The Crane Quilt
It all started years ago when I designed four white cranes on a brown background with a lighter tone that moves from the left to the right, enhancing the movement and energy that comes from these beautiful birds. I was pleased with the design but frustrated when I realized that collecting the small brown fabric pieces was going to take years. I was also intrigued about why this image had suddenly taken form in my imagination.
During a visit in Italy my brother expressed his appreciation for my new interest in quilting, something very new to my former country, and in that moment I decided, without telling him, that the crane quilt that I had designed was going to be his. When I returned to America I started piecing the brown swatches together and included a few images of animals to capture the essence of his personality: vibrant, energetic, playful, with an element of surprise.
After that visit we talked more regularly on the phone, with a depth that had never been there before. Due to my mother’s advancing age I thought our closeness was natural as we anticipated her death. With time a feeling of disquiet emerged that I didn’t understand.
Then one night I woke up abruptly with a strong pain in the right side of my abdomen, which disappeared after few minutes. At the same time my husband awakened from a nightmare of falling. I was left with the clear knowledge that something awful had happened. I thought of thieves coming to our house, but we checked all the windows, the front porch and the back porch: all was very quiet, and our home was enveloped in darkness.
Early the next morning I received the phone call from my sister that my brother, while supervising the renovations on his condo, had been accidentally hit by a construction crane and had fallen head first into the room below and was now in a deep coma. He had fallen at the same time I woke up with that strong pain (with six hours difference). He died two days later, after donating his organs.

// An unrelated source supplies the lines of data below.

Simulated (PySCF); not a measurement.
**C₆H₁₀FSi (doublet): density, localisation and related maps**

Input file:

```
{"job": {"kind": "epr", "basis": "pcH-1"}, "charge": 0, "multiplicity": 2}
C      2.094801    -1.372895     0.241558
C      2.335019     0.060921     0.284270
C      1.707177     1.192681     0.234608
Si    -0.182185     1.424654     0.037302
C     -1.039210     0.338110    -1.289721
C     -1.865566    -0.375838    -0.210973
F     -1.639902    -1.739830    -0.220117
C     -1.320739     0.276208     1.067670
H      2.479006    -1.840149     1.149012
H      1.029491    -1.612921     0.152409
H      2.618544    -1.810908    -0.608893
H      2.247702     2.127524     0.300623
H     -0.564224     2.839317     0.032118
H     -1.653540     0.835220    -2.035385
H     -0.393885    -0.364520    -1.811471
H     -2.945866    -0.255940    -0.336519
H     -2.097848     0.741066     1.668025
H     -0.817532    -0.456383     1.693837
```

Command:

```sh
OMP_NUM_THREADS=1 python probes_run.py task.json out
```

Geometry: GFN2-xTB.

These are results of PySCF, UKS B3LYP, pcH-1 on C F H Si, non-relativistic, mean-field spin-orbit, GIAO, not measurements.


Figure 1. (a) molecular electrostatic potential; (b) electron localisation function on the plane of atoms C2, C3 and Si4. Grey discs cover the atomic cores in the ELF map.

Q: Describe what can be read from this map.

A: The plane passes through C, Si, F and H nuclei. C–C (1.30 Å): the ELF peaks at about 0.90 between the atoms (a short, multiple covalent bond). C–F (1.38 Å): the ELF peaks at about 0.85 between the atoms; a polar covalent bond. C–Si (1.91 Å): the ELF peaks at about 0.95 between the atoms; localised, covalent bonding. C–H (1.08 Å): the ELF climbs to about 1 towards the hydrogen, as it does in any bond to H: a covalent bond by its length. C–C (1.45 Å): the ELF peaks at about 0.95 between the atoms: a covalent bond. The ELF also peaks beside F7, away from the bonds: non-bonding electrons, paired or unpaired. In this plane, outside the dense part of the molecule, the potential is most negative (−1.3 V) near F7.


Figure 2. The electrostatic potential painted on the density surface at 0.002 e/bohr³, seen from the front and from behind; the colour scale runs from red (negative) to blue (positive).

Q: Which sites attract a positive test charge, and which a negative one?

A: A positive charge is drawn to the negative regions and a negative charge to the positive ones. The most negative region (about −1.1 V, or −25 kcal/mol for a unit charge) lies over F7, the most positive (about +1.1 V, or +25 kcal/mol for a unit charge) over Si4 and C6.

My heart was broken and my pain was devastating, but I knew that my unconscious was now more than ever supporting me.
Completing this quilt became my way of processing my pain, it was both a lament and a celebration of life, with all that it encompasses, from high to low, dark and light. It also portrays his family: him in the center, his wife in the center but below him, and his two sons at each side. To my surprise I discovered that if I follow this configuration with my hand I make the sign of the cross.